Every $k$ vertices in an $k$ - connected graph are contained in a cycle.
Here is a rough argument:
Take a cycle $C$ containing as many of the $k$ designated vertices as possible. If cycle has all the k designated vertices then you are done. Otherwise, By Menger's theorem , you can choose k paths from a missing vertex to the cycle $C$. The end points of the paths in $C$ divide $C$ into $k$ segments. One of the segments does not contain any of the designated vertices. Replace that segment by the two paths connecting the ends of the segment to the missing vertex.
It should be an induction statment, the induction is on k.
Base of induction begins with k=2 then we know every $u,v \in V$ have at least two vertex-disjoint paths (this is by Menger's theorem) $P_1=(v,...,u)$ and $P_2=(v,...,u)$ , we notice $P_1P_2$ is a cycle and u and v are both in it which means for every group |S|=k=2 it holds that it is contained in a cycle.
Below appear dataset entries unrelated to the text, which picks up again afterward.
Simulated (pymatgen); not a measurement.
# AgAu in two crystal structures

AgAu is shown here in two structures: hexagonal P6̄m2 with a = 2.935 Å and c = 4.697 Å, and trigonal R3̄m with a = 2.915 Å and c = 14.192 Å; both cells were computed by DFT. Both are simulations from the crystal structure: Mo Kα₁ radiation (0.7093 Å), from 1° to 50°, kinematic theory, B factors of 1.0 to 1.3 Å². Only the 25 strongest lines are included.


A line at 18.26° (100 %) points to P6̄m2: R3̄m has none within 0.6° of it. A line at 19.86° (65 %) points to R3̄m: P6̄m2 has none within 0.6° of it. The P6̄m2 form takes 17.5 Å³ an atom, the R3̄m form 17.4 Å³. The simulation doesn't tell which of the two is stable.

Induction hypothesis is that for k-1 - conectedness the statment holds, which means take any groups of vertices |S|=k-1 you'll have them sitting on a cycle C. So now it's left to take arbitary $v \in V$ in a k-connected graph remove it and this gives us a graph k-1 connected so a group |S|=k-1 sits on a circle and now it's only left to look at v-as suggested above using menger and creating a cycle.